U.S. House of Reps. approves measure to expand capacity of refineries

Local refineries looking to expand and increase their capacity
to refine crude oil might soon find the permitting process easier,
due to legislation passed Wednesday afternoon in the U.S. House of
Representatives.

The legislation – the Refinery Permit Process Schedule Act of
2006 – establishes updated regulatory guidelines for companies
looking to expand refining capacity and hike the nation’s domestic
ability to refine crude oil. It passed by a 238-179 vote and will
now go before the Senate for approval.

On the local level, the measure would impact American Refining
Group and United Refining Co. in Warren, and could also provide a
boost to local economies – potentially adding to a mini-boom in the
number of oil and gas wells drilled across McKean County and the
region.

“In a tight energy market such as we have now, the only way to
lower the price is to increase the available supply,” U.S. Rep.
John Peterson, R-Pa., said. “But in the case of oil, that’s not
enough. We also need refineries to turn that crude product into a
usable good. But, because of the permitting process, we haven’t
been able to build a new facility in this country in more than 30
years.”

While some refineries have expanded during the past decades, no
new refinery has been built in the U.S. since 1976. In that time,
however, unstable regulatory regimes have forced several to close.
Currently, there are 148 operating refineries in the U.S. – down
from 324 in 1981.

“This inability to create new refining capacity has put a
tremendous strain on the market and contributed to the rise in
gasoline and fuel oil prices,” Peterson said. “And though not a
silver bullet, simplifying and streamlining the federal permitting
process would encourage new refineries to be built and current
refineries to expand.”

Locally, ARG has built a new $3 million Isomerization Unit at
its refinery, which helped upgrade the company’s low octane light
straight gasoline blending component to a higher octane material.
Meanwhile, United Refining announced earlier this year that it was
undergoing a $450 million expansion, which included putting in a
coker. United officials said the expansion would increase its
output and payroll.

ARG President and Chief Operating Officer Harvey Golubock called
the legislation “long overdue.”

“This bill will go a long way toward eliminating overly
burdensome administrative processes that don’t add value to the
project or protect the environment,” Golubock said, adding it took
more than a year to permit a minor addition to the ARG
refinery.

“Bureaucratic roadblocks, couple with a NIMBY (not in my
backyard) mindset have made it all but impossible to expand
refining capacity in this country, resulting in increased imports
of finished products and contributing to the outflow of dollars and
a negative trade balance – which adversely affects all
Americans.”

Officials said the loss of refining facilities around the
country has had the effect of tightening the current energy market
to its limits. The total capacity at operating refineries – which
tend to churn out product 24 hours a day – is roughly 17 million
barrels a day, while total domestic demand averages nearly 21
million barrels a day.

The growing gap is met by an increasing amount of refined
products being imported from foreign sources with nearly all
proceeds returned to the countries or origin, including in Africa,
Eastern Asia and the Middle East.

The legislation would also direct President Bush to appoint a
federal coordinator to manage the multi-agency permitting process
among federal, state and local officials, helping to eliminate
delays for new or expanded gasoline, biofuel or
distillate-processing facilities and give the Environmental
Protection Agency priority in the coordination of permitting
schedules, preserving the strict environmental standards that must
be met for the facilities to be developed.

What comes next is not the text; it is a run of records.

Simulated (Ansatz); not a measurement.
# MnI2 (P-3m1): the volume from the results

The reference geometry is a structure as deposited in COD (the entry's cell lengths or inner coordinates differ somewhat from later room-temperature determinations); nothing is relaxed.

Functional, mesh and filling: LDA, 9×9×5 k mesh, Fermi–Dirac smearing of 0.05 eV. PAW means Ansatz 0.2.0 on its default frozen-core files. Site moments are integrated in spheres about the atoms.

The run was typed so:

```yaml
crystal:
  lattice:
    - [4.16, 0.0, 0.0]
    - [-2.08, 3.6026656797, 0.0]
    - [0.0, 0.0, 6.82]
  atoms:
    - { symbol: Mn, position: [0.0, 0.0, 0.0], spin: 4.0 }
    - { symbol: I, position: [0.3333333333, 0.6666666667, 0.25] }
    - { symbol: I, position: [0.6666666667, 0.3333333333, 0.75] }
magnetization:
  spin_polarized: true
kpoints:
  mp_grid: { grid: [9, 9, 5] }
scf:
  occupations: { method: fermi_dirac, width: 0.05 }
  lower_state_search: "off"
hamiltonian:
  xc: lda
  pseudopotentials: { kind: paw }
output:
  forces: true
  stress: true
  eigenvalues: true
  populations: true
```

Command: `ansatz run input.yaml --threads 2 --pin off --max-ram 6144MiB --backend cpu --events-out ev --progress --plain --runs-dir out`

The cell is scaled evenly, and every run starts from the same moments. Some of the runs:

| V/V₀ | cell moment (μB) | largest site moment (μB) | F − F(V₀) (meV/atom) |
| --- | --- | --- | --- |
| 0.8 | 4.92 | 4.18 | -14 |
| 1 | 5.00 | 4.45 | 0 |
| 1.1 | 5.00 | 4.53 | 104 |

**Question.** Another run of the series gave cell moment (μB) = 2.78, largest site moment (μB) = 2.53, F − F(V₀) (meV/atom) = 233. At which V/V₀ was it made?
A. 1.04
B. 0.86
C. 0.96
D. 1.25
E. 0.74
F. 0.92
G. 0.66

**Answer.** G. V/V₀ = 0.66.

Officials also said the bill directs the president to recommend
at least three closed military bases for suitable sites for
potential new refineries, one of which must be designated for
biofuel refining.

Peterson has been pushing for ending the long-standing
moratorium on drilling in the Outer Continental Shelf.

“There will come a day in the not-so-distant future when
alternative energies will supplant oil and contribute to a cleaner,
healthier and more efficient future,” Peterson said. “Until then,
we need reasonably priced energy to run our economy and provide an
adequate standard of living right now.”

There was no word on when the Senate would take up the bill for
a vote.

A call seeking comment to Larry Loughlin of United Refining late
Wednesday afternoon was not immediately returned.